A looming land grab for internet governance by the United Nations' International Telecommunications Union (ITU) could spell a drastic change for governments and internet service providers alike.
The union's plan to revise a 1988 International Telecommunications Regulations (ITR) treaty this December has drawn the ire of civil libertarian groups like the Electronic Frontier Foundation.
But the union's motivations are far from a desire to annex the internet, other observers say, describing it instead as a move to deal with today's "unregulated world of VOIP and online content".
Representatives from 193 nations will meet in Dubai this December to redefine the scope of the ITU's ITR treaty, a set of principles governing global telecommunications interconnects and cost structures.
The treaty currently covers operational, regulatory, economic and legal concerns in telecommunications, including things as banal as the 'accounting principals' behind interconnection fees.
The regulations, primarily aimed at traditional voice networks, were developed well before the advent of Skype, and before VoIP as a technology began eating into the core voice revenue stream telcos traditionally relied upon.
According to iiNet's chief technology officer. John Lindsay, new delivery models have given the "old world" of government-owned telcos an impetus to fight back.
"The ITU would love to make the messy unregulated world of VoIP and online content go away," Lindsay told iTnews.
Carriers in both developed and developing nations have seen voice revenues decline in almost direct proportion to the growth in traffic across the the application layer in recent years, thanks most notably to services like Skype.
The European Telecommunications Network Operators Association (ETNO) last week released its submission urging the ITU to outlaw net neutrality legislation and protect its right to negotiate ‘quality of service’ (guaranteed) and ‘best effort’ (no guarantee) network traffic agreements with content providers.
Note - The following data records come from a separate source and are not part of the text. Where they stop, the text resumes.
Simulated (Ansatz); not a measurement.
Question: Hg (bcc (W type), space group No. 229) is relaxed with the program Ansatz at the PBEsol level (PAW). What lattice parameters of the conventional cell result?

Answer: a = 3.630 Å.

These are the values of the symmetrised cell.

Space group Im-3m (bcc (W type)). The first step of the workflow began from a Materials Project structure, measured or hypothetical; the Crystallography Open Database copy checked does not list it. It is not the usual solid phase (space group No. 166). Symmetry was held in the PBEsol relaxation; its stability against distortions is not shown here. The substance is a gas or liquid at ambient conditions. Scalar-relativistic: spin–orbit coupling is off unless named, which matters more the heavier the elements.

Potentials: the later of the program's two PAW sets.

But if this is the current state of affairs the ITU is trying to ‘fix’ on behalf of telcos, it’s also one the union created, Lindsay said.
"The ITU can be thanked for sky-high global roaming charges, high international voice terminating access prices, and codifying the Dense Wavelength Division Multiplexing plan," he said.
"[The multiplexing plan] has lead to the dramatic reduction in the cost of international circuits and helped drive the exponential growth of internet traffic over the last decade since they introduced G.694 in 2002.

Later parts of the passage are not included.